News - Chrysler
Chrysler enters new era
Chrysler reborn again as sale to Cerberus is completed and a new logo is launched
10 Aug 2007
THE CHRYSLER GROUP entered a new era this week as an independent car manufacturer after its sale to private equity firm Cerberus Capital Management was completed.
The former chairman of home improvement retail giant The Home Depot, Bob Nardelli, was named chairman and chief executive officer, with former CEO Tom LaSorda second-in-charge as vice-chairman and president.
Interestingly, former Chrysler Jeep Australia boss Judy Wheeler has continued her climb up the corporate ladder, rising to director of international marketing and communications for the Chrysler Group.
She reports to executive vice-president of international sales, marketing and business development Michael Manley.
As we reported last week, it was expected that former VW brand chief (and ex-Chrysler COO) Wolfgang Bernhard would be named chairman, however, Chrysler said in a statement that he declined an offer to become non-executive chairman, citing personal reasons.
While Mr LaSorda has remained at Chrysler, COO Eric Ridenour elected to resign after 23 years of service. His position will not be filled.
"The New Chrysler" also this week announced the return of its "Pentastar" corporate logo after a nine-year hiatus during the company's involvement in the US-German marriage that created DaimlerChrysler.
First created as the Chrysler Corporation mascot in 1962 under then-president Lynn Townsend, the Pentastar has received a bolder, three-dimensional update for 2007 and has now been unveiled from top of Chrysler headquarters tower.
"Having the Pentastar back – in its new form – serves as the perfect symbol for The New Chrysler," said Steven Landry, executive vice-president - North America Sales and Marketing, Service and Parts.
"The Pentastar represents all the pride that employees feel for the 85-year history of Chrysler, and the confidence we have in our new direction." The original Pentastar had five triangles which floated independently in a pentagon shape, broken by a five-pointed star in the middle.
Chrysler says the new Pentstar, with some changes by Trevor Creed, senior vice-president – Design, conveys strength and precision by fusing the ends of the five triangles to enclose the star and complete the pentagon.

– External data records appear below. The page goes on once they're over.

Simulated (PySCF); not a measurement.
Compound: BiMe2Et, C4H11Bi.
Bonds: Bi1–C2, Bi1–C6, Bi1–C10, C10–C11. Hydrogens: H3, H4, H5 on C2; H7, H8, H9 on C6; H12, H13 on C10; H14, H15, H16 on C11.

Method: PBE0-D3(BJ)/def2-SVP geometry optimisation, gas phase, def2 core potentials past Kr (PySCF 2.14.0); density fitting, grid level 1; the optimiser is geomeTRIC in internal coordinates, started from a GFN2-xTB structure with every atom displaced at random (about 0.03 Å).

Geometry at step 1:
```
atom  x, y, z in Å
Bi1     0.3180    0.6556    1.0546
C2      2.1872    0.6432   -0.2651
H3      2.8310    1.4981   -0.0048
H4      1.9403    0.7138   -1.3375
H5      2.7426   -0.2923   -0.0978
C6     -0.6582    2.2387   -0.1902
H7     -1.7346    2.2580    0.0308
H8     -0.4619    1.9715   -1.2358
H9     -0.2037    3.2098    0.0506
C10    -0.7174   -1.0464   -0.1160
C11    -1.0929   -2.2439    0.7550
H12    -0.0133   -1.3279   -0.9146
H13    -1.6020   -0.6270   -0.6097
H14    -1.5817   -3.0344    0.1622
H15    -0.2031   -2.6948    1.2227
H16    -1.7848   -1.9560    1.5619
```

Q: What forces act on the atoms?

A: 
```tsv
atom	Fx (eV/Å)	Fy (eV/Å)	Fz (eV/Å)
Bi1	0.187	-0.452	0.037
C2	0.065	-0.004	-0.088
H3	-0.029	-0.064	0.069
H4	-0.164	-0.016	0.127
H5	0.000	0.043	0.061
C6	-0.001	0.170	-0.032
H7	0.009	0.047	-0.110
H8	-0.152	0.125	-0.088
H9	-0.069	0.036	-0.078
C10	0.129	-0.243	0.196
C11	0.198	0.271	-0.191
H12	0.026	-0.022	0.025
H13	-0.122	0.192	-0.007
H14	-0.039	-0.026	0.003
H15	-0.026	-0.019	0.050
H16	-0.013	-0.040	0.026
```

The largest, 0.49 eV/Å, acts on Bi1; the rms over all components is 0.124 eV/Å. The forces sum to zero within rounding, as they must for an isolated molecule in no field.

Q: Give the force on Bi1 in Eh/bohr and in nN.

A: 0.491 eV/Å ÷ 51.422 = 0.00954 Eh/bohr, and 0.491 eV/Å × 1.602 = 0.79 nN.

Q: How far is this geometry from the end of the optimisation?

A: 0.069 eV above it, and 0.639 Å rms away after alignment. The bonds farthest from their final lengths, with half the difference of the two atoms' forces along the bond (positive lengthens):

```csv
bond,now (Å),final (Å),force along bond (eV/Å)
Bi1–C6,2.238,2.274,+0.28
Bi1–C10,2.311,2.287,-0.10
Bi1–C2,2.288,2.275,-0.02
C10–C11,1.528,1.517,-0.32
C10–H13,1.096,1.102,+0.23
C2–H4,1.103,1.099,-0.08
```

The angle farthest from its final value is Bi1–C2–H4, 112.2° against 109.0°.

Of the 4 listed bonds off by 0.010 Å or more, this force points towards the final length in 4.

"What we wanted to do was give the mark a look of extremely high quality," said Mr Creed. "We closed up the gaps in geometric unity and added a sense of solidity that gave the star shape a much slimmer, high quality, precise appearance.
"I do not envision us using this mark on our products, only on buildings, signage, corporate stationary and business cards,” Creed said. “It’s about who we are, not what we build.” The revised Pentastar was rolled out in all new corporate ads starting from yesterday (August 8).